DEMYSTIFYING INDIAN REFINERIES AND THEIR GRMs

In India, we have six standalone refineries, of which three are in public sector while three are in private sector, which are Reliance Industries (33 million tonne) Essar Oil (7.5 million tonne) being operational and Reliance Petroleum setting up 29 million tonne and would be operational in December 08. In public sector, we have MRPL (10.5 million tonnes) Chennai Petroleum (9.5 million tonnes) and Bongaigaon Refinery with 2 million capacity, per annum. Oil marketing companies (OMCs) like IOC, BPCL and HPCL also have refineries but they are not standalone and hence performance of these refineries are not available, though these OMCs have been reporting GRMs of its refineries. BPCL has two refineries, one in Mumbai and another one at Kochi while HPCL has two with one in Mumbai and another one at Vishakhapatnam. IOC has 8 refineries spread across the country.

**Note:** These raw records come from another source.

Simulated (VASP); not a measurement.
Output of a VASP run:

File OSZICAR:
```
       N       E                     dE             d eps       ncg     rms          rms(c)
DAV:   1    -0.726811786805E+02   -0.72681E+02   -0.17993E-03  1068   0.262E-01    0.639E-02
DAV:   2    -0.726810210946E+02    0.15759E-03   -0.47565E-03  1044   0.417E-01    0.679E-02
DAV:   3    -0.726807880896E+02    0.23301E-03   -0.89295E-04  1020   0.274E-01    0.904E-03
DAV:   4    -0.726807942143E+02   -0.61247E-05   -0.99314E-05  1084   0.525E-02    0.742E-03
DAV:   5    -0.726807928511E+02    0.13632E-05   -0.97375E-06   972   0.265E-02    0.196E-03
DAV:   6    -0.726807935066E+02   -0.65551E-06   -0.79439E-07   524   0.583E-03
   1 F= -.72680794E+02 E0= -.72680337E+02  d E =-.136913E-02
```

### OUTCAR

Now let us understand what is GRM. It is “Gross Refining Margins” being difference between crude oil price and total value of petroleum products produced by the refinery. Suppose a refinery has purchased crude at $ 140 barrel and have realized $ 155 barrel on sale of petrol, diesel, ATF, Kerosene, LPG and Naptha etc., hence, in this case GRM is at $ 15 per barrel.



The standalone domestic oil refineries are paid import parity price, which is the international price of the product plus insurance, freight and custom duty. So, higher custom duty on product would result in higher GRM. It may be seen that June quarter results having reported by MRPL and Chennai Petroleum, has posted higher GRM of $ 18.03 and $ 15.89 per barrel, respectively, due to this reason, while Reliance Industries Ltd. (RIL) has posted GRM of $ 15.70 as RIL refinery is an EoU and not catering to the domestic market. In June 08 the government reduced custom duty on Petrol and Diesel from 7.50% to 2.50% while on Petro products from 10% to 5%. Though the country is not importing any Petrol and Diesel, this reduction of the custom duty has reduced the GRM of standalone refineries.



The second point which determines the GRM of a refinery is its Nelson Complexity. Higher Nelson Complexity of a refinery enables it to process sour crude which gives a better GRM, due to price differential of crude between sweet crude and sour crude. Sweet and sour depend on sulphur content of crude oil and sweet has less than 0.5 per cent sulphur while sour crude has more than 0.5 per cent. India largely imports the sour variety as environmental standards in India permit higher suplur content in petrol and diesel. RIL refinery has complexity of 11.7 while Essar Oil has 12 and Reliance Petroleum would be having 14. In public sector, MRPL has complexity of 7.5 while Chennai Petro has 7 and Bongaigaon Refinery is at 5.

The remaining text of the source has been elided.